So, a friend has presented me with an opportunity. they're basically offering to sell me thier grandparents 270K house for 235k. (appraisal set the 270 value) There are a few minor stipulations, mainly they can keep a room or two worth of the estate's stuff there for up to 90 days so they can deal with it... doesn't bother me. Other advantages: closer to work, (1 mile closer) has a huge lot, 2 floors (one unfinished) is much larger, has alot of upgrades done, such as new insulation, wiring, windows, roof and heating system. It needs some updating... but nothing needing fixed now. A mustachian approach to updates could see a solid 100K added to the value of the house, based on the sales of other homes in the area even in this just-starting-to-recover market. Interest rate is lower, so PMI results in only a 20 dollar increase in monthly payments... for six months. see below.
The problem is, it doesn't have a shop, and the style of the outside of the house isn't my favorite. It's that really wide fir-shingle type siding. I could replace it with hardie plank I suppose, in the future.
Now, my current house was purchased at the bottom of the market, and I have about 20K in equity in it. I really like my house... it has a large shop, remodeled 3 years ago, (by previous owner) and is easy to maintain. The problem is, it's next door to some appartments (admittedly, they're decent neighbors and I've become friends with some of the people that live there) and has been re-zoned for high-density housing, and is on a small lot. It's near a future station for the Portland area MAX system, and it's the stated goal of the city to increase population densities around those stations... not sure what that means for the future.
So, my plan for buying this house is as follows:
-Finance on a 7/1 arm to get in the house. I'm forced paying some PMI since I'm only bringing 7% down to the deal (the bank only uses sale price to calc this). I plan to re-fi at six months into a 30 year, at which point I can use the appraised value. I'd be well under 80% LTV at that point, especially if I do some of the easy upgrades to the house. I risk some up-ticks in interest rates, but I'm thinking it won't be much in six months. I'll let the houses equity pay re-fi costs, if I can do so without exceeding 80% LTV.
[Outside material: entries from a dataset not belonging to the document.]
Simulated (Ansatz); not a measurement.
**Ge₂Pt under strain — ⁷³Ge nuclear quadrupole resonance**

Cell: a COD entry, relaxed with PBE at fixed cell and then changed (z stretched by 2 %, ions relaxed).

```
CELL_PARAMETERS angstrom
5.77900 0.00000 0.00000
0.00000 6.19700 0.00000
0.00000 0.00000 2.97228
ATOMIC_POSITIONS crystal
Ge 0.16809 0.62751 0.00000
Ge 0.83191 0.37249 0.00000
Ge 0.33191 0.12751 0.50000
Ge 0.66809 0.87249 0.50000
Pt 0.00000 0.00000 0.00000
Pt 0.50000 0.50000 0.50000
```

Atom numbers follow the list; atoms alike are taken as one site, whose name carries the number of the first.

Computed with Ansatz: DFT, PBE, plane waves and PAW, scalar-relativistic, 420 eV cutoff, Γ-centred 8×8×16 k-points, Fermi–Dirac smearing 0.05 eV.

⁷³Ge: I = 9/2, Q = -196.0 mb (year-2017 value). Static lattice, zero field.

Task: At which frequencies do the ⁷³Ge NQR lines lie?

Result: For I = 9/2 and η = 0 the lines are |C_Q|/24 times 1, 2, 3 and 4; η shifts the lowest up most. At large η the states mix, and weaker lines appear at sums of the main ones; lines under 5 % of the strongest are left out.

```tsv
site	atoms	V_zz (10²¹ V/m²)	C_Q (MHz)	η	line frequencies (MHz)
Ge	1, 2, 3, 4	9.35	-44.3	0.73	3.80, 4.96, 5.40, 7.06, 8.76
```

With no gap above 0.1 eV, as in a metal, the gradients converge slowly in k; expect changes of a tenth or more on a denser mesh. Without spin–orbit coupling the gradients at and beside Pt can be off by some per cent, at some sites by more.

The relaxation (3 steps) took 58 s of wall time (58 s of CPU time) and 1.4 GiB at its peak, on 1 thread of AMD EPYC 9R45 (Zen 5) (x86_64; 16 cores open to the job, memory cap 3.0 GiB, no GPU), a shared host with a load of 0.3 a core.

What it really comes down to... is do I give up a house I really love, for an instant 35K increase in non-liquid net worth, and a house that may consume some of the 35K to make the way I want it? It seems like, if I look at it one way, I'm just buying a liability, since i would put some money in it over time. On the other hand, I'm buying a house at 13% off in an appreciating market, and I'd still sink 15K into my existing house building a 2nd bathroom anyway. Either way, those invested dollars would pay off, but those invested dollars are pretty non-diversified!
Does anyone have any thoughts?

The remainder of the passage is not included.